Thursday, August 13, 2015

Risk

With Elai around for a few weeks (don’t know how many more times I’ll have the privilege), we introduced her to some classic movies that our hosts have laying around: I Am Sam, which shows how fiercely people can love no matter what are the differences between them (my favorite part is when Sean Penn makes that “O” with his mouth when he first sees his baby daughter as a newborn: you know right there what the whole movie is about). That was the first, and then last night, Shawshank Redemption. Anything with the word “redemption” in it has to have something intriguing, is my guess.

I’m not a risk taker. So of course what gets to me about this movie every time is the risks that Andy takes, knowing what is coming.  I don’t mean the calculated risk when he bargains with the evil guard to get beer for his friends and almost gets himself thrown off a building. This was a risk to get ahead in the game, and it pays off. No, I mean when he locks the guard in the bathroom, and sits back in the warden’s chair, and plays Italian opera for the whole prison camp until the guards break in and stop him. He pays dreadfully for this moment of freedom, but you get the impression he doesn’t regret it. It’s almost exactly the same scene in It’s a Beautiful Life. And there is a scene in one of Ayn Rand’s stories like that, too, that I can never forget: A couple is pursued by the police (can’t remember why) and she is shot, and he stays with her, holding her, even after she dies, and the police get him. Ayn Rand is all about knowing how to value things and being willing to pay, even with your life, for what you really want.

She’s an atheist, but she gets some things really well, for example, this whole “What does it profit a man to save his life and lose his soul,” idea, even though she doesn’t believe in souls. She doesn’t believe in heaven, either, but she has the best picture of heaven in Atlas Shrugged that I’ve ever read. She paints people’s gifts building on each other, and everyone adding value to what everyone else does, so that the community soars together as a body into achievements none could reach alone. And near the end, the hero comes out of hiding to spend a few minutes with the heroine and then pays for it with his life (almost—Rand cheats and practically resurrects him; she just can’t get away from Jesus, no matter how hard she tries, which is why it’s so much fun to read her)

Do you know Rand brought Robert and me together for the first time 25 years ago? We were at a church conference, and at the end of the day I found him in a chair outside his hotel door, reading C S Lewis (my favorite). He asked me what other books I liked, and I mentioned Ayn Rand (his favorite; there is a whole story there, but that’s for another time), and he had never met a Christian who would admit to liking her, and so the conversation began.
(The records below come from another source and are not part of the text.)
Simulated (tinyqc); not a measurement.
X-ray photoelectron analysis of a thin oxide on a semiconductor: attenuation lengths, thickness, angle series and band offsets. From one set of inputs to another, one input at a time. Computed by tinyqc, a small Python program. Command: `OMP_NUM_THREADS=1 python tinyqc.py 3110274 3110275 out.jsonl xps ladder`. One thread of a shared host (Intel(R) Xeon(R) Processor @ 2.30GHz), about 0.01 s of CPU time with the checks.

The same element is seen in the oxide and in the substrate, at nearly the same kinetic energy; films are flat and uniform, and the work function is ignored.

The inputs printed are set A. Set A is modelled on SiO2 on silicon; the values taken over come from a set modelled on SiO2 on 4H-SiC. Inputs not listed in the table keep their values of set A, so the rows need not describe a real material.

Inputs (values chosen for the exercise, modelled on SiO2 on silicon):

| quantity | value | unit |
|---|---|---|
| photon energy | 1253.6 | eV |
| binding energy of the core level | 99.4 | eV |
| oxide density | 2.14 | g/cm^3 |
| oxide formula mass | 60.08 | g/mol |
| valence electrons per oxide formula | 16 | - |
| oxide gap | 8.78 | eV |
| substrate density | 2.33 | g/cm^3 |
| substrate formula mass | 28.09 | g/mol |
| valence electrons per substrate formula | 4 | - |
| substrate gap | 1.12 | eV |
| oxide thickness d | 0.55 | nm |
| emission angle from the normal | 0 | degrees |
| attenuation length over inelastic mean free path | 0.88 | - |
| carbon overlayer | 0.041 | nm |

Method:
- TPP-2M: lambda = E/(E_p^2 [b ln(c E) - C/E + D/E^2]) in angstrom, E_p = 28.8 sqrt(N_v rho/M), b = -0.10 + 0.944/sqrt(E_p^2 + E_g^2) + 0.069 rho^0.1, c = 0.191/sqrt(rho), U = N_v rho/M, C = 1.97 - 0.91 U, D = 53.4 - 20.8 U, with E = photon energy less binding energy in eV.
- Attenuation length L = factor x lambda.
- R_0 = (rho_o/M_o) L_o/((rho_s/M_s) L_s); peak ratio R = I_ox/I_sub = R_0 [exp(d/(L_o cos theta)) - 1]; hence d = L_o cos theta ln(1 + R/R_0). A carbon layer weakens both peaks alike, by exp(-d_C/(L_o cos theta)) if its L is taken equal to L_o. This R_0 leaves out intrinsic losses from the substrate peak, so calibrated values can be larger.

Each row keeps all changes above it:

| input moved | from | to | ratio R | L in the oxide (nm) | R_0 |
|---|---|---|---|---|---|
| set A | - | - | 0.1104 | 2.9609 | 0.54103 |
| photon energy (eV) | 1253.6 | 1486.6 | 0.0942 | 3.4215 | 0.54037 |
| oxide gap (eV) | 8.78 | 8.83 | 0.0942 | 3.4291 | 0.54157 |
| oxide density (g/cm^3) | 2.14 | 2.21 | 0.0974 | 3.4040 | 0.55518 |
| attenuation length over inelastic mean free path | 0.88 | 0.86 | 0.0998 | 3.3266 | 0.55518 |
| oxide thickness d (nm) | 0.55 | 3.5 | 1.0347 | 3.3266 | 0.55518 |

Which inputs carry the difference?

Jesus’ whole life was like Shawshank Redemption, was what inspired Shawshank Redemption, as well as Ayn Rand’s Atlas Shrugged (isn’t she in for a surprise!) . He prepped for 30 years to get it right. Then he threw his life away so he could spend three short years with us, the love of his life, knowing what was coming, the torture, the death, the consequences he’d pay for what he’d dreamed of and hoped for all those years: us, coming to him, recognizing him. He played his three years like a forbidden opera in a prison camp, and we looked up at him whom we’d pierced, and we tasted freedom for the first time, and we fell in love.